Two things get filed under the same word, and the filing is the problem.

The first is a knowledge base: a corpus of documents, code, or tickets that you embed once, share across every user, and query occasionally to ground an answer. The second is memory: what one agent, acting for one person, did and saw and concluded — the running record it consults to stay coherent from one turn to the next. Both use vector search. They are not the same workload, and treating them as one is why so many agent memory setups feel wrong.

A knowledge base is one big index that many people read. Memory is a million small indexes, each read by exactly one agent, constantly.
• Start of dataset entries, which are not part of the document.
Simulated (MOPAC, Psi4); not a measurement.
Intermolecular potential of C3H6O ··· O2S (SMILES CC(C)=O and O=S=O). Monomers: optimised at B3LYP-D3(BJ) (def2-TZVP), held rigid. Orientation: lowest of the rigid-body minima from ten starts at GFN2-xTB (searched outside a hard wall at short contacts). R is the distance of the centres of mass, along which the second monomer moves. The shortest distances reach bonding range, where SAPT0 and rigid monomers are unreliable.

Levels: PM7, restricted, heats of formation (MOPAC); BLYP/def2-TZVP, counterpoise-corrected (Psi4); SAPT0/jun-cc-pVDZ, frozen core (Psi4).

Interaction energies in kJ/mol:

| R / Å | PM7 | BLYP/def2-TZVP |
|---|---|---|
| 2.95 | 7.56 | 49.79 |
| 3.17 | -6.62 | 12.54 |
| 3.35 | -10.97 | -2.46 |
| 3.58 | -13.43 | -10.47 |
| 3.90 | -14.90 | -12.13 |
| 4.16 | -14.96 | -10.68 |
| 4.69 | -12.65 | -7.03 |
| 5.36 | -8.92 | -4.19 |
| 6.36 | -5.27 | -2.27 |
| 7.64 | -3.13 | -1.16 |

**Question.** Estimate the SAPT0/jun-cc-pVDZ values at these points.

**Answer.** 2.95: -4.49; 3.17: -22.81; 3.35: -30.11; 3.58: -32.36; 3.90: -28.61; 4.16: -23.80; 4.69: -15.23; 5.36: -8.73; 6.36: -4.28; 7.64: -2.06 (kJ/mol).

Line up the properties and they point in opposite directions. A knowledge base is large, shared, read-mostly, and latency-tolerant — a few hundred milliseconds to fetch grounding is fine. Memory is small, private, write-heavy, and latency-critical — the agent touches it on nearly every turn, and it belongs to one user who would rather it not sit in a shared multi-tenant store at all. The hosted vector database, the thing the whole industry reached for first, is superb at the first profile and structurally bad at the second.

Why the server is the wrong home for memory#

Put per-agent memory in a hosted vector DB — a Qdrant or Milvus or Weaviate cluster, or a dedicated agent-memory server — and you can make it work with namespaces or per-tenant collections. Then scale it. Now one cluster holds millions of tiny indexes, most of them cold most of the time, each carrying per-namespace overhead, and every recall — the hot path, the thing that runs on every turn — pays a network round-trip. You have also collected every user's private episodic memory into a single system with a single breach blast radius. Each of those is a direct consequence of the workload being small, per-user, and hot, which is the exact opposite of what the server was optimized for.

Embedded engines invert all four at once. One database per user, living in-process, means recall is a function call rather than a request. Offline-first means the agent's memory survives a dropped connection. Local means the private data never leaves the device unless you deliberately sync it. The awkward parts of the server design aren't tuned away — they're designed out.

The three claiming this half#

sqlite-vec is the pragmatist's answer. It is a vector-search extension for SQLite — dependency-free C, MIT/Apache licensed, now sponsored by Mozilla — that does fast brute-force nearest-neighbor search over vectors sitting in the same file as your relational data. It runs anywhere SQLite runs: laptop, server, phone, Raspberry Pi, and the browser via WASM. If an agent's memory is thousands of items, not billions, brute force is not a compromise — it is the correct, boring, fast choice, and you get SQL joins against your metadata for free.

ObjectBox comes at it from the embedded-database side: an on-device store with built-in vector search, ACID guarantees, and — the part that matters for memory — out-of-the-box data sync. It is engineered for mobile, IoT, robots, and hardware where CPU, memory, and battery are all scarce. If your agent lives on a device rather than in a datacenter, this is native ground.

Qdrant Edge is the server vendor conceding the point. Announced in private beta on July 30, 2025, it is an in-process, offline-first build of Qdrant that keeps the grown-up retrieval features — hybrid dense-plus-sparse search, multivector/ColBERT scoring, structured filtering — with no background service, plus selective device-to-cloud sync. That last feature is the whole thesis in one setting: decide, per item, what stays private on the device and what graduates to the shared corpus. It is still partner-curated and not generally available, so treat it as a signal of direction more than a thing you can pip install today.

The rule to take away#

Stop asking "which vector database for my agent?" and ask "which half of the workload is this?"

The reason "agent memory" keeps feeling like a solved problem that isn't is that it was quietly handed to the wrong tier. The corpus can stay in the cloud. The memory wants to come home.